OPEC Vienna meeting’s success above 90%, says expert
Baku, Azerbaijan, Nov. 29
By Leman Zeynalova – Trend:
The success of OPEC’s upcoming Vienna meeting is above 90 percent, Cyril Widdershoven, a Middle East geopolitical specialist and energy analyst, a partner at Dutch risk consultancy VEROCY and SVP MEA-Risk, told Trend Nov. 29.
“Main players are willing to get their act together, in which Saudi Arabia and Russia are showing their power at present,” he said.
In September, OPEC producers agreed during an informal meeting in Algiers to cut down the oil output to 32.5 million barrels per day (bpd) from current production of 33.24 million bpd. How much each country will produce is to be decided at the next formal meeting of OPEC on Nov. 30 in Vienna.
The expert pointed out that Saudi Arabia is very much interested in this deal, as it will push valuation of its ARAMCO IPO in 2017 to higher levels.
“A crude oil price increase will be bringing in additional billions of dollars to Saudi Arabia, which all parties involved are very much interested in,” Widdershoven added.
As for non-OPEC countries, the expert said that main issues for Moscow are Saudi Arabian and other Arab OPEC producers’ requests that non-OPEC countries, such as Russia, Canada and the US, cut at the same levels.
“Russia will try to have a geopolitical assessment in place, in which it will give into the requests of Arab OPEC members to cut, as this will additionally give it some positive feedback from Saudi-UAE and possibly others on MENA-related (Middle East and North Africa) issues at present,” he said.
However, the expert believes that the US will not commit itself to production cuts.
“In a free-market situation, the US government is not at all able to force production cuts on its privatized companies or IOCs (international oil companies),” explained Widdershoven.
But shale oil will not be making such a large impact on the market in which production is even expected to fall in 2017-2018 due to very low investment or capital expenditures in the last 3 years, according to the expert.

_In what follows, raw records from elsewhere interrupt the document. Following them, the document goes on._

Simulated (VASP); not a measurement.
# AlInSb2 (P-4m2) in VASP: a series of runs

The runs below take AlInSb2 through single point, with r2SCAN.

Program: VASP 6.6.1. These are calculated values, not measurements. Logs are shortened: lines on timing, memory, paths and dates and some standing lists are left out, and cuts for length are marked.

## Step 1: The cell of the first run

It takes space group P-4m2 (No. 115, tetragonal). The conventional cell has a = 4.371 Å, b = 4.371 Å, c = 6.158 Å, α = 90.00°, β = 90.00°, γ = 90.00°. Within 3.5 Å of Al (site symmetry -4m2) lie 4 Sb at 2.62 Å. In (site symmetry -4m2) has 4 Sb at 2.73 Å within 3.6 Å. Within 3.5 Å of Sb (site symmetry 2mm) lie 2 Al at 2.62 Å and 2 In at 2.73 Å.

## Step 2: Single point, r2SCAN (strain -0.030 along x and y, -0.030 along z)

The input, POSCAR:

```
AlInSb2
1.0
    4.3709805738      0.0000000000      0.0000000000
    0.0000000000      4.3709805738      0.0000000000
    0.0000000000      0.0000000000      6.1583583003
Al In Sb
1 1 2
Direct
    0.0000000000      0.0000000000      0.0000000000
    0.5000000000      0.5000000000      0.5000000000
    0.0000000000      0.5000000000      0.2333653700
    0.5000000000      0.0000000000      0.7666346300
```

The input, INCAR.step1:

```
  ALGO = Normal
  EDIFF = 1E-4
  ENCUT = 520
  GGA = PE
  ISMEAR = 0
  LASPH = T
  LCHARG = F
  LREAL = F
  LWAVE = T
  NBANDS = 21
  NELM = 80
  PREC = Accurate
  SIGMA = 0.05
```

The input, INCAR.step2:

“Decline of production is imminent in large parts of the world, so oil prices will be hitting higher levels for sure. Cuts at present are just to show the power of OPEC and non-OPEC members to have a say in the market,” he added.
Widdershoven pointed out that success is however a small issue, as the market is looking for guidance and some positive news to look forward to higher price levels and lower excess oil volumes in 2017.
It is needed, to keep production levels at volumes needed, as more and more it is becoming clear that production and supply are reaching a breaking point, he said, adding that supply will be lagging behind, while demand is growing steadily.
“Somewhere in the next months we will see more and more information that the oil glut is over. We are reaching a different situation very soon,” said the expert.